Fatigued

Fatigued

Sometimes I get tired of talking about being Black. Hell, sometimes I get tired of being Black. Quite frankly, it is exhausting. Everyday I must defend a part of me that I did not ask to be a part of. I must construct and deconstruct images of myself that have been imposed by the media. I must change minds and tendencies that are so deeply rooted in hatred, laws and traditions all over the world, that I cannot walk down the street without someone’s scornful eyes piercing me or without receiving a certain amount of unwarranted hair-curiosity from strangers. I rejoice when I see a fellow black man or woman because sometimes the comfort of physical similarities can ease the weariest heart. Especially now, as I study abroad, I crave patrimonial similitude – a common ancestry that places so much meaning and common ground in normal body language; a glance, a nod, the way we walk. Yet, I find myself floating along among the 50 shades of whiteness, not expecting – no, never wanting to hope – to see any dark spots in the midst.

In Central America, just as in the United States, the shades of people vary from cloud white to freshly ground coffee Black, with every hue of brown in between. However, even abroad, the connotation behind the word ‘Black’ and people of African heritage remains to the same – a menace. I listen to other Costa Ricans and some of my peers speak about how “dangerous” the province of Limón, Costa Rica is, how it is filled with thieves, murderers, and drugs. I find it no subtle coincidence that the province is composed almost entirely of black people, descended from the Caribbean. I traveled through Panama City, Panama where beneath the high rises and mega malls lie miles and miles of slums – whose Black people curiously poke their heads out of the doorways when tourists pass by in taxis. I have rode in the back of a taxi, when the French tourists in front of me pointed at a Black girl on a bike with dreadlocks and haughtily dubbed her a “ghetto girl.” I have walked through the neighborhoods of west Tuscaloosa, where in contrast to the historical mansions and pristine university across town, thousands of Blacks and Latinos live in run-down Section 8 housing, without air conditioning or other amenities.

Yet, how is it that I can feel closer with these thieves, drug dealers and ghetto girls than with their lighter-skinned counterparts? The answer lies in the commonality of our constructed truths – we are seen the same. Yes, some Black people are drug dealers and some steal things. But so do white people. These are not traits intrinsically derived from our blackness, but rather stereotypes thrust upon our darkness so that when one person commits such a deed, every fear is confirmed and that person – thief, robber or drug dealer – blazes the way as a cultural representative. I feel a certain proximity to Black people everywhere because many of us bear the same burden, fatigue. We are constantly trying to fight stereotypes and break molds. Constantly fighting to tear down the images constructed of us and build a brighter, more realistic image.

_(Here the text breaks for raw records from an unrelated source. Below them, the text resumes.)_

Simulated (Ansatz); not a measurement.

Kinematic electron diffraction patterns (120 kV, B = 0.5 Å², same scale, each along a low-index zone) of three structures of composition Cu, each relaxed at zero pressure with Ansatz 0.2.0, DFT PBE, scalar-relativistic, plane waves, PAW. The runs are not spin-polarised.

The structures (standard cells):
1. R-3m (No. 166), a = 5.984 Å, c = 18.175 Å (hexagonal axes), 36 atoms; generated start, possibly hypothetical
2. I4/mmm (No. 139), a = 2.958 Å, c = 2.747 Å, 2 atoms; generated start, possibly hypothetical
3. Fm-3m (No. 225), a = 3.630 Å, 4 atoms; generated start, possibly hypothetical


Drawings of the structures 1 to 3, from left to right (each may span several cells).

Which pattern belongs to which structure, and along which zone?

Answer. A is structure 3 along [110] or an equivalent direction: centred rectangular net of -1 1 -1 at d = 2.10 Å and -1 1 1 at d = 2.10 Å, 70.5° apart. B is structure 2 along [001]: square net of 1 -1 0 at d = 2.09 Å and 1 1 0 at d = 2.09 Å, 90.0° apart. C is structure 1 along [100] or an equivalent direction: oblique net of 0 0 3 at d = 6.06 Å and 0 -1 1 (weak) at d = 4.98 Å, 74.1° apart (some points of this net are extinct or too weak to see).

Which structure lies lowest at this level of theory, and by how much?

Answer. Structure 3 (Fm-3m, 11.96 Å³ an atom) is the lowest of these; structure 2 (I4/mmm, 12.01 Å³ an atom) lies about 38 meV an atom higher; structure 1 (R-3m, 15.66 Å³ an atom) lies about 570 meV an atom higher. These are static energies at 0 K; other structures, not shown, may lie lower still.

Resha Swanson b-fatigued-photo

These things are difficult. This is not an overnight struggle or a quick fight, but a lifetime battle that we pass down from generation to generation. So, to all my white counterparts and those who make decisions, all we ask is that you let us be black. Let us tell our story and show you who we are. Stop telling me who I am and what I do. Do not tell me that I am dangerous and murderous. Just sit back, be quiet, and let us show you who we are – a group of proud and strong people. We are a group of people who persevere and triumph. We area group of many faces and shades but with a common thread and story that holds us together. We are a people who tire but never quit.

Sometimes I am tired of being Black; but I will never quit being unabashedly, unapologetically black.